May 31, 2010

@twitter annotations : What I learnt at the hackfest….

A few of us joined in at the new Twitter office in downtown SF (right next to Moscone Center) and were for the first time shown what Twitter is doing about  “Twitter Annotations”. We probably created the first set of 3rd party applications around this new API. During the Hackathon I spent some time to wear my “Scalable web architecture” hat to think what I could learn from this experience which I’ve summarized below.Twitter

Twitter annotations from a developer’s view point is just an extension to existing APIs which now allows posting of additional structured content along with “tweet”. The content stays within the context of the tweet and will be retweeted/shared automatically with the main tweet. Twitter has some recommendations on how the annotations should be structured, for example they were talking about “type” which sounded very much like Open Graph’s “type/category” concept, with the difference that Twitter has left the field open for any kind of “type” users want. Facebook, if I remember right, had strongly recommended users to use a small set of “categories/types” which they published. Twitter accepted these annotations in multiple formats of which I tried the “simple” and “JSON” protocols. The “JSON” way was the most recommended/used medium of annotation during the whole hackathon. While annotation structure (using JSON) did allow multiple “types” in the same tweet, there were a few limitations which were slightly constricting. The first big one was that the current implementation allowed only 512 bytes in the annotations field. The second limitation was that the structure, while its JSON, it only supported a few levels of depth in the structured annotation. This was extremely restrictive for the use case I was trying to hack up.

There were a few things I learnt during the whole 32 hour experience. The first one was that twitter had actually hosted these half baked APIs on http://api.twitter.com and http://www.twitter.com, which I’m glad to say is still accessible using my account from outside twitter’s buildings. Of course the hackers(we) had to be white-listed to get access to use it, but from an operations view point this is extremely gutsy since one bad ACL code fragment could expose a lot of uncooked APIs to the whole world. This approach of testing is not new to Twitter and is frequently used for A/B testing in newer (more agile) organizations around the world.

The second was the fact that while Cassandra is in use at twitter, they don’t use it as the primary datastore for all the tweets (yet). They have other uses for it which they didn’t elaborate. The version of Cassandra they use is close to 0.6.2 which just got released. It also looked (from my discussions with one engineer) like cassandra treated rack-awareness and datacenter-awareness in a slightly different way. In the previous documentations I read, they both were the same for all practical purposes. In other words, I need to research this a little more since optimizations in this area can boost Cassandra's performance across datacenters.

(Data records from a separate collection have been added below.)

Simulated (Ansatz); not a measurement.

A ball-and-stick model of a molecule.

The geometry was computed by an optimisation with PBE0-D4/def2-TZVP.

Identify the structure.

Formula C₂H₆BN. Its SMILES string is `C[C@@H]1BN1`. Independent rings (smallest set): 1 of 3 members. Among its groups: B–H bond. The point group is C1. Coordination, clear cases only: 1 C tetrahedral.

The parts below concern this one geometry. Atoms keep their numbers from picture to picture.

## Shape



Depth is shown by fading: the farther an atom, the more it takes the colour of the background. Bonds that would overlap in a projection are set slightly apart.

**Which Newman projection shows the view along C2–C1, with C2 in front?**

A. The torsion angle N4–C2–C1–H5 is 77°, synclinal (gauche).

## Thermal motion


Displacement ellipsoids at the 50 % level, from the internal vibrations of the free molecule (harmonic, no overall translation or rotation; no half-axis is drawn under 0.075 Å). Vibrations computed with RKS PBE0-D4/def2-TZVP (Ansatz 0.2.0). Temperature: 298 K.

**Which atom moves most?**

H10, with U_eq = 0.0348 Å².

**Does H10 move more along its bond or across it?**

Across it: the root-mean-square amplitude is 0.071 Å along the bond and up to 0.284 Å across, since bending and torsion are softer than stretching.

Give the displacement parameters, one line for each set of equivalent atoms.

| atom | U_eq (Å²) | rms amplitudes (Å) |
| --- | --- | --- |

The third was that while Twitter uses cutting edge tools for a lot of different things, they don’t have service discovery nailed yet. They are playing with zookeeper, and I believe they will use that eventually, but its not there yet. This by itself is amazing because without service discovery, the management of configuration and rolling out configuration changes becomes centralized which has its own advantages and disadvantages. At the organization I work, we are playing with cassandra as a service publication/discovery tool for monitoring and consuming services. The short discussion I had with twitter folks about using cassandra in such a way validated the work work I’m doing with cassandra. But I’m still puzzled why others are not thinking about cassandra (or other eventually-consistent datastore) for service discovery. It sounded like Zookeeper might be an overkill for my organization, but I should take a look at it again.

The fourth was that Twitter employs a lot of very smart/passionate people who are amazingly good with most of the network/application stack. They dove into things like browser/javascript/cookies and then switched to dissecting network traffic using sniffer tools to debug a possible Oauth implementation bug and other weird things. This just adds to the current popular wisdom that scalability/stability/security can’t be done in small little silos.

The fifth and final I’d like to write about is the hackthon itself. Its amazing how Twitter organized this hackathon, got a group of hackers to play with their new APIs and gave them ability to demo their hacks to the likes of Paul Graham  and Ron Conway. In return they got very interesting product-ideas and use-cases for a feature which is still unpolished and unreleased. But more importantly they also got a bunch of hackers to intentionally and unintentionally break the feature and discover some serious and some very annoying bugs. They also got feedback on what does and doesn’t resonates with developers. In a way this is similar to what some other organizations (including Google) already do with their alpha/beta program, but nothing beats the velocity of hacking up 10 to 20 almost-ready products around a brand new feature in less than 32 hours.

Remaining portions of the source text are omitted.